How to find acceleration from velocity, coefficient of kinetic friction and radius of curvature I've been going through the various sections of my Engineering Dynamics HW and I've been struggling to solve this problem for a while:

A car is travelling at a speed of 30 m/s at the top of a hill at a given instant. The coefficient of kinetic friction between the tyres and the road is 0.8. The instantaneous radius of curvature of the car’s path is 200 m. If the driver applies his brakes and the wheels lock, what is the resulting deceleration of the car tangent to its path?

I already know that $$\vec{a}=\frac{d\vec{v}}{dt}$$ And that $$\mu=\frac{\vec{F}}{\vec{F_N}}$$ But I'm unsure how the radius of curvature plays into the problem, and how to decompose the resultant vector acceleration into tangential and normal components.
I do not want the solution, rather assistance with the concepts and finding the equation that will answer the problem.
 A: 
But I'm unsure how the radius of curvature plays into the problem, and how to decompose the resultant vector acceleration into tangential and normal components.
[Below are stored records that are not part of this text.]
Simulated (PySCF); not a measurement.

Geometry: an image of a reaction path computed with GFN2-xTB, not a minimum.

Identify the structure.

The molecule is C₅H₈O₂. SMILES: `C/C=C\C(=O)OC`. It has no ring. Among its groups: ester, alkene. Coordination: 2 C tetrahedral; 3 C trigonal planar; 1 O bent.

The radial (normal) component points towards/away from the center of the circle. The tangential component points tangent to the circle, perpendicular to the radial component. At the top of a circular hill this just means that radial is up or down and tangential is left or right.
Using this you can just apply Newton's second law to each component like one does in most introductory Newton's second law problems:
$$F_{\text{rad,net}}=ma_\text{rad}$$
$$F_{\text{tan,net}}=ma_\text{tan}$$
The radial acceleration (sometimes called centripetal acceleration) depends on the radius of the circular path (an equation for this should be derived/given to you), and of course you are asked to find the tangential acceleration.

I already know that $$\mu=\frac{\vec{F}}{\vec{F_N}}$$

Small note here, but you can't divide by a vector. The simplified model of friction just relates magnitudes of the friction and normal forces
$$F_\text{friction}=\mu F_\text{N}$$
$$\mu=\frac{F_\text{friction}}{F_\text{N}}$$
One could write out a vector equation where $\mathbf F_\text{friction}$ is a vector of magnitude $\mu F_\text{N}$ perpendicular to $\mathbf F_\text{N}$, but it's probably more trouble than it's worth.